Performance Controller By Simon Sherbourne
Published December 2023

Akai APC64

Akai’s APC64 is much more than just a successor to the APC40 — in fact, it’s much more than just an Ableton controller...

Akai’s APC40s were physical manifestations of Ableton Live’s Session view, with a clip‑launching grid, faders and encoders, and even the crossfader cueing system. As such they were uniquely suited to live performance or DJ‑style sets. The APC64 is more like Novation’s Launchpad Pro or Ableton’s Push, with the focus shifted to instrument playing and sequencing, which probably reflects the way most people actually use Live. Vestigial faders in the form of touch sliders, and a bank of onboard CV outputs, mean the new APC still has some differentiating features.

First Touch

The APC64’s pad grid features eight rows of square, velocity sensitive pads that generate polyphonic aftertouch. The grid is surrounded by mode buttons along the top, functions to the left, Scene launchers to the right and track controls along the bottom. The touch strips are split out to the sides. A single tiny display and push‑encoder combo to the bottom right provides limited but useful visual feedback when navigating settings or using the sliders.

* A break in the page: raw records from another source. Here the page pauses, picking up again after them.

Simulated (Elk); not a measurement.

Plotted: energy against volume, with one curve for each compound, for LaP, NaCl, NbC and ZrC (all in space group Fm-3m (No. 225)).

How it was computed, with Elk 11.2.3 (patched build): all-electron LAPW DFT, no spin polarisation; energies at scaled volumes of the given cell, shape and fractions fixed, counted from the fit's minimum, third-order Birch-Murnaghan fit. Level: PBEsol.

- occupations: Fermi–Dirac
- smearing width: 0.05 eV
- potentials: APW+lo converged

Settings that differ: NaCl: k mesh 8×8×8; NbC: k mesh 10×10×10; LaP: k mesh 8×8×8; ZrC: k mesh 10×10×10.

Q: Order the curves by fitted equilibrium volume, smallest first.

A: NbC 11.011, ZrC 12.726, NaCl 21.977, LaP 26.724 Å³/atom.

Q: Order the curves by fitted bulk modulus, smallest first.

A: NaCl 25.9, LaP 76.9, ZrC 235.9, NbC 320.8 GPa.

The unit is, unsurprisingly, bigger than a Launchpad but is very light and portable compared to a Push, and needs only a USB‑C cable for connection and/or power. The lights are bright and colourful on the pads and indicator strips next to the touch controls. Along the back you have eight multi‑purpose CV ports, a MIDI input and two MIDI outputs, which mirror the same port. MIDI is via mini‑jack, and three DIN adaptors are included in the box. All in all it’s a solid, well‑built device, as you’d expect from Akai.

The APC64 measures 272 x 371 x 34.5mm and weighs 1.6kg.The APC64 measures 272 x 371 x 34.5mm and weighs 1.6kg.

Ableton Mode

The APC64 is primarily an Ableton controller (the ‘A’ doesn’t stand for Akai) but can toggle between two modes: Ableton and Standalone. In Ableton mode the two primary grid views (Session and Note) control and mirror what’s happening in Live. Session view provides clip management and launching, using the familiar convention of displaying an 8x8 section of Live’s grid, with pads lighting up to indicate the presence of clips, showing their colours and their play/record statuses.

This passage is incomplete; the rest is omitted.